You’re old enough to have been around the block at least onece; old enough to be considered a rational adult (no longer twenty-something) and still young enough to do whatever it is you want to do.
I would never go back; it was hard enough the first time!
I’m thirty-four. And I’m happy with who I am.
This smacks of regretting the past which is a past-time I loath to indulge in.
There are things in my life I often think of changing but in the end I feel things are the way they are for a reason. I may not like it or understand it but hey, that’s the way it is.
Life is this.
Life is me moving forward. Looking back, lamenting, is pointless. All I can do is look forward, make changes, accept, and move on.
The universe is so full of all I need that I can only look to the future with eyes wide open and a heart full of excitement!
I’m 37. Life became wonderful for me at 35, then 36 and now at 37 its the best. I love who I am. It took me a long time to figure it out, but its awesome. I can’t imagine ever being 18 again and having to look at my life ahead of me and figure it all out again.
It’s definitely not 19. At 17, 18, I thought I had it all figured out. Now I see I do know some pretty great things about myself (from writing, reading, thinking) but my assumptions about other people are off. If my parents threw me out tomorrow I would be living on the streets and I can’t buy alcohol. It sucks.

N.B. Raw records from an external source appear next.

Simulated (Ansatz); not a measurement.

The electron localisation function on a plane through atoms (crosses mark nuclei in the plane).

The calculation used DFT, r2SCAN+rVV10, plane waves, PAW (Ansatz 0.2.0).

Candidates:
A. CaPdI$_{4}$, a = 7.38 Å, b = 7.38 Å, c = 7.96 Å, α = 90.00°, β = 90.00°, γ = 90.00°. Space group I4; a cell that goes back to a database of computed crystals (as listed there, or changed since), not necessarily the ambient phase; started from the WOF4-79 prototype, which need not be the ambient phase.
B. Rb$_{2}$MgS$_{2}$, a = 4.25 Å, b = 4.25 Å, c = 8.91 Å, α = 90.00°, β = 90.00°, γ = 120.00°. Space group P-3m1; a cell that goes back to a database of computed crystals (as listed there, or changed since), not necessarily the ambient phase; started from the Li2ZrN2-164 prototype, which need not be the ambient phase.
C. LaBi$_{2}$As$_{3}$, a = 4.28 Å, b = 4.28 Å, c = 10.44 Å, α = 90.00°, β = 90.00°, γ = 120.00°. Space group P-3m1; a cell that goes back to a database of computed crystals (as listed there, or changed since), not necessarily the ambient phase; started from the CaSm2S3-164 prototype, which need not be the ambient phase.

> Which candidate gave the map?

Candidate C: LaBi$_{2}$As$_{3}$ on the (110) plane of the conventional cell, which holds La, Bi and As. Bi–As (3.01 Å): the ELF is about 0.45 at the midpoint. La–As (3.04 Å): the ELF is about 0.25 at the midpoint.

But there is the whole, “I have my entire life ahead of me!” vibe that is cool. I have lots of time to make mistakes and learn from them. And time to grow. Besides, I know some 30 year olds who are as clueless as I am at 19.
The day before yesterday, I celebrated my 33rd birthday.
I remember when I turned 30. I was petrified. I was going to be old. Eeeeek!
Now, you couldn’t freaking pay me enough to go back. I still make my share of stupid mistakes, but I learn from them much more quickly now. I don’t make the same mistake twice anymore. Except with my son. He was an “oops.” But he’s just so cuuuuuute, so I guess I’ll keep him.
Anyway, I like being in my thirties, but my best friend Lynne just turned 52. She swears up & down that except for menopause, hitting 50 was the best thing that happened to her. This woman is so terminally hip that she makes me really, really look forward to getting older. My mom is the same way. She’s 53, and just digging the crap out of being 53. My mom wears bright colors and big flower patterns, tells people to p*** off, and encourages her grandchildren to wreak havoc on their parents.
I like the age I am now, but I think turning 40 will be fun. I think I might throw myself a huge party.
At 4 you don’t walk around with a poopy diaper unless your parents are weird. But you have little or no responsibility, and being naked is nothing to be ashamed of . . . yet.
At 26 you’ve hopefully paid all your college debts off and you’re successfully independent. Maybe you’re married, maybe single. Who cares? You’re not stuck in school anymore.
If anyone even tries to convince me that being a teenager is fun, . . . just don’t do that. For some of us, fun just started this past year. For others, it won’t start until we’re no longer forced to buy education.
So far the best age I’ve been is very young. Maybe four, maybe a bit younger.
I really, really like the age I am. If I had to choose a different age, however, I’d ask to choose a different gender too, so I could be a little old lady. Little old ladies get away with everything.
I liked eighteen. It was the year my brain started working properly. At fifteen and sixteen, it was doing great, but wasn’t very reliable in any sort of unusual situation. At seventeen, things started to change. At eighteen, life was bliss. Pure, sweet bliss.
I just turned nineteen today (yesterday, actually…I need to go to sleep), and I wonder if things can get any better. It’s going to be interesting finding out.
I’m rather looking forward to my late 40’s. Most of the really thoughtful, compelling people I know are around that age.
I’m with Canadian Sue on this one…and everyone else that said their current age is the best one.
Ultimately, wishing you were another age, isn’t positive.
Knowing what I know now…and being in a younger body…now that’s something to ponder.
Learning the lessons of life, is tough. I wouldn’t want to do it again.